Former leader of Timor-Leste speaks on Bernard Collaery case

Photo by Gary Ramage/Reuters: Xanana Gusmsao

Xana Gusmao, the leader of the battle of Timor-Leste from Indonesian occupation spoke out on 6 July, about the welcome decision of the Australian government to stop lawyer Bernard Collaery’s persecution, for acting on behalf of whistleblower witness K. His statement is reproduced below in full.

Bernard Collaery after the have been dropped 

I commend the decision of the Government of Australia to discontinue the persecution against Mr Bernard Collaery.

I have written to the Prime Minister, the Hon Anthony Albanese, thanking him and his government for the decision which has been made in the interests of justice and the relationship between Timor-Leste and Australia.

Mr Collaery was being persecuted for alleged breaches of the Australian national security laws by disclosing that the Australian intelligence services bugged Timor-Leste’s cabinet room during oil and gas negotiations. The bugging of Timor-Leste’s cabinet room which was undertaken for commercial purposes, was illegal and unconscionable.

The Timorise people are grateful for the courage shown by Mr Collaery and supported the stand he took in this matter. Mr Colleary and his client Witness K, are greatly respected in Timor-Leste. We recognise their enormous contribution to our struggle to achieve permanent maritime boundaries with Australia in the Timor Sea.

The President of the Republic, His Excellency Jose Ramos Horta, worked tirelessly behind the scenes to provide a number of affidavits to the Australian courts in support of Mr Collaery and was prepared to travel to Canberra to give evidence in court.

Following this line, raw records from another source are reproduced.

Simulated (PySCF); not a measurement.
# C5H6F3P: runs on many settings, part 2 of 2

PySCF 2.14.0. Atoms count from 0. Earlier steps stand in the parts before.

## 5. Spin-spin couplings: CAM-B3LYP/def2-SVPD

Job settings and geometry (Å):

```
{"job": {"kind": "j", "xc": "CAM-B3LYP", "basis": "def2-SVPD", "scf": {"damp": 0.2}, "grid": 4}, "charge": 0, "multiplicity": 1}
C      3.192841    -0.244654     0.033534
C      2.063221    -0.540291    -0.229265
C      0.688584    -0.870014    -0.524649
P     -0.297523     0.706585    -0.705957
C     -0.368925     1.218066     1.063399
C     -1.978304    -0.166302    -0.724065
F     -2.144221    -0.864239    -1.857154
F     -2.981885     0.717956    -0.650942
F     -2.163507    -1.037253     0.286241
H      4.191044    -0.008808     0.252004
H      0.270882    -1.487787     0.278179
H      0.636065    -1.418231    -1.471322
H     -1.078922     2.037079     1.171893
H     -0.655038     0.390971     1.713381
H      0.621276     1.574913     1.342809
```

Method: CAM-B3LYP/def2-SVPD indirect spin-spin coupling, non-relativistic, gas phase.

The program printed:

I also raised the matter directly with the previous Prime Minister as well as the newly elected Prime Minister, the Hon Anthony Albanese MP. I would also like to thank the Hon Tanya Plibersek, the Australian minister for the Environment and Water, who I met on the sidelines of UN Ocean Conference in Lisbon on 30 June 2022, who showed a profound  understanding of Timor-Leste’s concerns about the prosecution and took such prompt action to raise the matter within her government.

I want to acknowledge the contribution of civil society in Australia, and around the world. Activists, lawyers, academics, Members of Parliament, supporters of Timor-Leste and many others campaigned for years to have this prosecution dropped. This is also an important day for them.

The decision of the Australian government to discontinue the prosecution is just and fair. It is the right decision for the relationship between Timor-Leste and Australia. The decision allows our countries to move in a positive way to strengthen our relationship of friendship and cooperation.